The Future of City Communications

A solid social media strategy has the ability to humanize government, boost transparency, and get the city hall closer to the residents. What are some of the do's and don'ts to help cities on this journey?

6.5 minutes
The Future of City Communications

The onset of social media has changed the city communications landscape tremendously. Cities can now reach more people with a tweet or a Facebook post than a cover story in a local paper. City leaders must adjust to the new reality of the 24-hour news cycle. At the same time, they need to actively engage with their residents and respond to their needs.

To fully encourage resident trust and engagement, here are some of the best practices from across the U.S. to make government communications future-proof.

Shaping the Narrative

In the era of social media and multi-channel communications, it is important to develop consistent messaging and audience-focused content. Consciously creating a positive and realistic story of a city can have an enormous impact on residents’ relationship towards their city and those who govern it.

A unique approach towards reshaping the city’s narrative comes from Detroit. Mayor Mike Duggan hired a Chief Storyteller, journalist Aaron Foley, to fight against the outdated tales of a city plagued by industrial decay, race riots, and violence.

Foley said most people only hear one of two stories about Detroit: one that focuses on crime and poverty, and the other centered on downtown revitalization. To counterbalance these narratives, his team shines the light on small business owners, block leaders, and other regular Detroiters. During his tenure, Foley launched and edited The Neighborhoods, a digital platform with an all-Black millennial staff where city residents, usually overlooked by local media coverage, can share their stories.

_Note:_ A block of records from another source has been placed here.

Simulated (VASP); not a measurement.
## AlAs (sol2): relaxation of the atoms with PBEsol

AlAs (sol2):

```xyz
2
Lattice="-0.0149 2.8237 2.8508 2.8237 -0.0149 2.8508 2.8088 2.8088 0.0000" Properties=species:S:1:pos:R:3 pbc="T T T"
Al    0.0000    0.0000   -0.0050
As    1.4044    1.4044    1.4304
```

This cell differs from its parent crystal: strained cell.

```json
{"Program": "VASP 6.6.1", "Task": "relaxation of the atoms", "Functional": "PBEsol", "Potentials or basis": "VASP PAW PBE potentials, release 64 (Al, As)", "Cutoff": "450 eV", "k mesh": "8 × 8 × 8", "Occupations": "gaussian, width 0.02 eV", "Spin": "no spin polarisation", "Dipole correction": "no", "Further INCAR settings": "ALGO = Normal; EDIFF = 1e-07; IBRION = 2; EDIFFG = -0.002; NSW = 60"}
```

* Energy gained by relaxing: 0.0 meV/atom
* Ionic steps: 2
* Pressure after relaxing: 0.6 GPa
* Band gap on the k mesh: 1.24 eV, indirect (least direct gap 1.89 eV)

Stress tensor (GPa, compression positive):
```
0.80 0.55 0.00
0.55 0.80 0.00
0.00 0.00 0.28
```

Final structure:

Considering how quickly misinformation and inaccurate content spreads online, having control over the government’s narrative is more important than ever. Cities have an important role to play as community leaders and should ensure the information on their social media is trustworthy. At the very least, this means checking sources before posting news articles and deleting false and inflammatory information from their pages.

For example, in March 2017, Las Vegas experienced an unexpected wind storm that prompted some news outlets to report that the airport was closed. The city’s social media team was quick to set the record straight with a retweet from McCarran Airport’s official Twitter account and the hashtag #VegasWind.

Engagement: A Two-Way Street

Social media make a two-way conversation with residents easier than ever before. However, cities have to actively listen and talk to their residents. Using the platforms only for ‘broadcasting’ won’t have the intended effect.

Besides publishing community news and updates, cities’ social media managers need to actively respond to resident queries that come through social media. This way, government social media accounts can also serve as a way for officials to be more transparent.

City social media managers should focus on creating visually appealing content in the form of videos, infographics, follower photos, and memes. Visual-based posts are among the most shared across social media and are the key ingredient for successful engagement.

To humanize the government and become more relatable, cities shouldn’t hesitate to drop the serious tone and post fun content. Getting closer to the residents should be the ultimate goal of any government-led social media strategy.

Multiple Channels vs. Integration

Research shows that people process information differently. This is why communication across multiple channels is so important. One person might react to a notification on social media; the other one prefers personalized email. However, the myriad of channels might cause confusion both for administrators and residents.

To find a good communication strategy that works for all, the cities should keep in mind the growing number of mobile users.  In fact,  the smartphone penetration rate in the U.S. has continuously risen over the past ten years. In 2011, only 35 percent of all U.S. adults owned a smartphone. As of February 2021, already 85 percent of adults became smartphone owners.

As a result, mobile applications that integrate several communication channels in one spot can be a win-win solution. This approach was used by the city of Menlo Park, which is using the Simplicity application. The app integrates not only the city’s social media channels and the website but also includes features such as announcements, events, a ‘report a problem’ button, and many others. Through the app, the cities can often reach up to 20 % of locals.

Celebrating Data Wins

When shaping a city narrative, communication teams should show how data improves city governance. What these victories look like can vary from city to city. Examples can range from a data-intensive predictive fire risk model in New Orleans to Louisville’s platform analyzing data to improve traffic conditions and road safety.

How to do it? Communication teams can publish a press release in local media about the current milestones in the city’s data-driven projects, for example about launching an open data portal. They can also accompany city announcements on any topic with maps, charts, or infographics. These can then be presented on social media,  in the annual reports, or during town halls.

Publishing blog posts is yet another avenue. These can be as short as 500 words – no need to write a book. City staff could write something about a particular challenge you’re addressing with data, like this piece from San Jose, or this one from Denver.

To leverage the power of social media,  city managers should encourage their front-line data teams to post about their work. For example, Kansas City tweets under the hashtag #KCStat during performance management meetings. If possible, cities should create visually attractive posts showing results related to the use of data, such as the amount of money saved. Or host an online town hall or a virtual chat with Chief Data Officer and/or  Mayor to answer questions from the community.

Best practices in city governance need to be visible and widely recognized – only then can the forward-looking mayors and their teams keep focusing on initiatives that bring real public value.